There’s a perrenial thought that rolls around each year, every year, like clockwork; that this year we will find the one true mountain bike. The one bike to rule them all: that rides uphill faster than a mountain goat; that descends faster than Greg Minaar; that roosts sinuous and gnarly singletrack with equal aplomb and does it all without a moment’s hesitation or excess puppy fat.
But let’s be frank: this kind of hyperbole is just that: hyperbole. No bike will ever do everything well: a 3.5in travel bike will never descend as well as a World Cup downhill rig, and likewise, a downhill rig will never climb as well as a whippet XC bike. Okay, they’re extreme examples but what they do highlight is that bikes are inevitably built as compromises. Trail bikes are the jack-of-all-trades, master-of- none, and will be beaten uphill by short-travel XC rocket ships, and down by more gravity-focused machinery.

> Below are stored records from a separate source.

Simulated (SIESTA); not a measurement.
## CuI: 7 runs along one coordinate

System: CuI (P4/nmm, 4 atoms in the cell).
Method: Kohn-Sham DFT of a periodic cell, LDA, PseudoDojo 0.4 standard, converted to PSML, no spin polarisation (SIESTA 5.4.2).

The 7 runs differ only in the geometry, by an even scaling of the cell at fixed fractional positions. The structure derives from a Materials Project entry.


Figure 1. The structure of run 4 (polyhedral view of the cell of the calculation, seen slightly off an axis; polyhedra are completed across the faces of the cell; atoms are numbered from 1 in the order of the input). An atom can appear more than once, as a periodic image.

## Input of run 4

Yet they’re the staple trail rider’s steed, what most folks’ are riding (or aspiring to ride): they’ll climb better than a DH bike ever will, and descend more confidently than an XC race bike. And it’s worth nothing that as you move to a lighter XC extreme or to a more burly downhill one, the relative compromises of these bikes are merely shifted.
But year-on-year bikes are getting better as materials and manufacturing technologies dovetail with advances in suspension, components, tyre technologies, and so forth. The result is that, although bikes are still compromises, the range of compromise is being reduced incrementally year-on-year so that bikes are now better in more situations than their predecessors were.
Today things are most definitely better than ever as the refocus of many brands on shorter travel bikes in the 100mm range has meant significant drops in weight, and optimised geometry and suspension quality (22lb, £2000, 100mm XC full-suss bikes that genuinely are trail assured, anyone?). The upshot is that the window of compromise has undoubtedly been significantly reduced. Materials have played their part, but, for real riders, with real pockets, the £4,000 carbon superbikes remain top-shelf wet dreams. What are genuinely important are the £1,000 to £2,000 bikes: the ones that most riders will actually be riding out there.
This was brought home specifically when we were in the Lakes on our Bike of the Year shootout as we seem to have finally reached a true watershed: where the compromises made on bikes are almost negligible, so much so that the best of today’s 4in travel lightweight XC full-sussers can truly take on virtually everything the trail has to offer, climbing and descending as voraciously as is possible. The limiting factor now is the rider baulking at the terrain, not the bike, which is just as it should be.
Which brings us full circle to the days of yore when we raced one bike up, down and along, without even an idea of specialist downhill or XC bikes.
That bike was the mountain bike. Today, we may have just seen it return. At last.